Faith Hunter practices Cow and Cat Pose (Bitilasana and Marjaryasana). She is wearing a white shirt and gold tights and sits on a burgundy mat. In the background is a blue-gray sofa with an embroidered pillow and a large green plant in a white pot.
(Photo: courtesy of Faith Hunter)

MarjaryasanaBitilasana (Cat-Cow )

Come onto your hands and knees with your wrists under your shoulders, and knees under your hips. Spread your fingers wide. Your spine is in a neutral position with abs engaged. When you inhale, arch your back and lift your chest forward. At the same time, the belly relaxes while the sit bones spread apart. As you exhale, round the back, drawing the belly toward the spine and dropping your chin to your chest. Allow your inhale and exhale to initiate the movement and continue flowing in and out of the poses. Do this for 1–3 minutes. Be mindful not to swing your head vigorously.

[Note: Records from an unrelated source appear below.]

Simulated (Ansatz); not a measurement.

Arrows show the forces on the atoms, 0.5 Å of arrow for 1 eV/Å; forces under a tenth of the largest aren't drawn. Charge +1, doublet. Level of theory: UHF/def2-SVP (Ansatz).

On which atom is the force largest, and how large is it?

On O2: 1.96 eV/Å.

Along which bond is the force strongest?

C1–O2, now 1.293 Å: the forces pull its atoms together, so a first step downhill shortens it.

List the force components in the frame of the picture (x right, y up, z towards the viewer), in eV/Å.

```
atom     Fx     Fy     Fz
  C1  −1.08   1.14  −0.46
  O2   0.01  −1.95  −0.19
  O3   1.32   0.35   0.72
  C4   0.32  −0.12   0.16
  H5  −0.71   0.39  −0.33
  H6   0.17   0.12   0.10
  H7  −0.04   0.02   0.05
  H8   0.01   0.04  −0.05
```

Faith Hunter practices Puppy Pose in yoga
(Photo: Courtesy of Faith Hunter)

Extended Puppy Pose

From Cat-Cow, slowly begin to walk your hands out in front of you. Keep your hips elevated and your arms shoulder distance apart, then gently release your forehead and chest toward the ground. Maintain active arms by pressing into the palms of your hands and lifting your elbows and forearms away from the ground. Make sure you draw the shoulder blades onto your back, and lengthen the spine in both directions. Hold the pose for 5–10 breaths. To come out of the pose, lift your chest and walk your hands back to return to all fours.

Faith Hunter practices Adho Mukha Svanasana). She is wearing a white shirt and gold tights and sits on a burgundy mat. In the background is a blue-gray sofa with an embroidered pillow and a large green plant in a white pot.
(Photo: courtesy of Faith Hunter)

Adho Mukha Svanasana (Downward-Facing Dog Pose)

From Tabletop, spread your palms, turn your toes under and begin to lift your knees off the floor. Straighten your legs, directing the hips toward where the ceiling meets the wall. Gently press your heels toward the floor (but keep in mind that your the heels do not need to touch the floor). It may help to keep your knees bent at first as you find length in your spine. Activate your outer arms, press the base of your index fingers into the floor, and lift your inner arms from the wrists to the shoulders. Spread your shoulder blades against the back, then broaden them. Hold the posture for 8–10 breaths.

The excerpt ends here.